Notice that there is atleast a split at the insertion of these elements: $4,6,8,10,12......$
That are all even numbers leaving 2.
Thus total such splits are $n/2$
Total higher level splits are thus:$n/4$
Total splits for the higher level than the previous one: $n/8$
Thus the total splits until the $nth$ element is inserted in the B-Tree is:
$n/2+n/4+n/8+......$
Which results in $n$. This is more than expected. I've made two approximations here:
1) Number of higher level splits is equal to half of the immediate lower level splits.This increases our answer.
2) Some starting elements don't contribute to the splits.

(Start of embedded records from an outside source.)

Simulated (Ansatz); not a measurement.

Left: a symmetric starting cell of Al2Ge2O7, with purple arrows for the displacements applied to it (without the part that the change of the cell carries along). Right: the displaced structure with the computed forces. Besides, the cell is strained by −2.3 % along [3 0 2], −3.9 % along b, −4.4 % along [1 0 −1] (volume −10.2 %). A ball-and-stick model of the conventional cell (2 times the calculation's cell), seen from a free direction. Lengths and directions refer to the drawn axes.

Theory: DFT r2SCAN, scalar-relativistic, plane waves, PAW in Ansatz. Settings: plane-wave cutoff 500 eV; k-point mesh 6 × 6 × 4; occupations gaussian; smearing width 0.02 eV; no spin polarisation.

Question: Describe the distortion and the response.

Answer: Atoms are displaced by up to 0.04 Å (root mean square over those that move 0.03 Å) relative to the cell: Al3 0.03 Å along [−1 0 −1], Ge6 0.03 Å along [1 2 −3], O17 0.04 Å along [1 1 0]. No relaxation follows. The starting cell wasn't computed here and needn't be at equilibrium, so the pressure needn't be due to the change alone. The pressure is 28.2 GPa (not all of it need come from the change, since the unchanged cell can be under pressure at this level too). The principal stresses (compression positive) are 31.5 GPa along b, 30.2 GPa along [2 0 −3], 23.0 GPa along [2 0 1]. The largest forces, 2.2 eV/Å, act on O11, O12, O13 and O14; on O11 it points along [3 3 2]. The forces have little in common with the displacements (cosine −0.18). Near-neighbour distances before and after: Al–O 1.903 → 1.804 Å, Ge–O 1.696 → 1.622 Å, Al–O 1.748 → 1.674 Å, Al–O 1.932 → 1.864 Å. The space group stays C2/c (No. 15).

Maybe these are the reasons why the answer is coming more. I can't enumerate these values exactly. Finding these values exactly would help me very much. Any help appreciated.
Moon

## 1 Answer

We know that every node except the root must have at least t−1=1 keys, and at most 2t−1=3 keys. The final tree can have at most n−1 nodes when n≥2. Unless n=1 there cannot ever be n nodes since we only ever insert a key into a non-empty node, so there will always be at least one node with 2 keys. Next observe that we will never have more than one key in a node which is not a right spine of our B-tree. This is because every key we insert is larger than all keys stored in the tree, so it will be inserted into the right spine of the tree. The fewest possible number of nodes occurs when every node except the deepest node in the right spine has 2 keys and the deepest node in the right spline has 3 keys. So at height 1, 1 nodes, at height 2, 3 nodes, …, at level h, 2h−1 nodes. In this case, n =2^(h+1)−1 where h is the height of the B-tree, and the number of nodes in B-Tree is #nodes = 2^(h+1)−2−h = n−lg(n+1). So for any n, the final B-Tree must have n−⌊lg(n+1)⌋≤#nodes≤n−1 (if n≥2).